Although a literal reading of the first sentence of Section 8 supports Cohen’s position, we must always be mindful that “ ‘there is no surer way to misread any document than to read it literally.’ ” Schierstead v. Brigantine, 29 N.J. 220, 231, 148 A.2d 591 (1959) (quoting Judge Learned Hand in Guiseppi v. Walling, 144 F.2d 608, 624 (2d Cir.1944), aff'd sub nom. Gemsco, Inc. v. Walling, 324 U.S. 244, 65 S.Ct. 605, 89 L.Ed. 921 (1945)). Moreover, “[disproportionate emphasis upon a word or clause or single provision does not serve the purpose of interpretation.” Newark *569Publishers’ Ass’n v. Newark Typographical Union, 22 N.J. 419, 426, 126 A.2d 348 (1956). And “[w]ords and phrases are not to be isolated but related to the context and the contractual scheme as a whole, and given the meaning that comports with the probable intent and purpose.” Ibid. In this context, we do not read Section 8 as freeing one co-obligor from his duty to another co-obligor or as preventing the instant action. Indeed, as noted, Section 8 contemplates that such an action will be brought exactly as occurred here.

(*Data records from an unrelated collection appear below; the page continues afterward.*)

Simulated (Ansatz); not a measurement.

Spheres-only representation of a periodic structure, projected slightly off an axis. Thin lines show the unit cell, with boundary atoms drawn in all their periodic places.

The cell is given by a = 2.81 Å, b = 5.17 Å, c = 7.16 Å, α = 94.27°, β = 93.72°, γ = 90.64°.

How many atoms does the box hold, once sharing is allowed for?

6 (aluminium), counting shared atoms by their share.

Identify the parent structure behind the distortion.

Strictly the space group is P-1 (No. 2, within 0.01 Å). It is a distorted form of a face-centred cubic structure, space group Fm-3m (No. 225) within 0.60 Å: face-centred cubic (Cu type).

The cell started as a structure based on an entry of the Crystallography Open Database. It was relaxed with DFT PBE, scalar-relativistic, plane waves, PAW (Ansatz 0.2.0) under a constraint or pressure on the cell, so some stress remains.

Cohen argues next that the trial court erred in basing his share on the settlement instead of on the outstanding debt. He further contends that the outstanding debt was $2,233,535.12 plus “minimum interest of $442,798.28, for a total of $2,676,333.40” and asserts that the estate’s one-third share is “at least $892,111.33.” In a footnote, he suggests that the estate is not entitled to credit for the $200,000 in collateral provided by Camhe to Republic because it was “separately negotiated and agreed to by the deceased without [his] input or agreement....” That claim deserves only a brief comment. Whether Cohen agreed to it or not, Camhe’s estate paid the $200,000 as part of the settlement, thereby reducing the obligors’ debt to Republic. Cohen concludes that if the estate is entitled to credit for the $200,000, then it only paid $7,888.67 in excess of Camhe’s share ($900,000 minus $892,111.33) and that his share is one-half of the excess, or $3,944.34.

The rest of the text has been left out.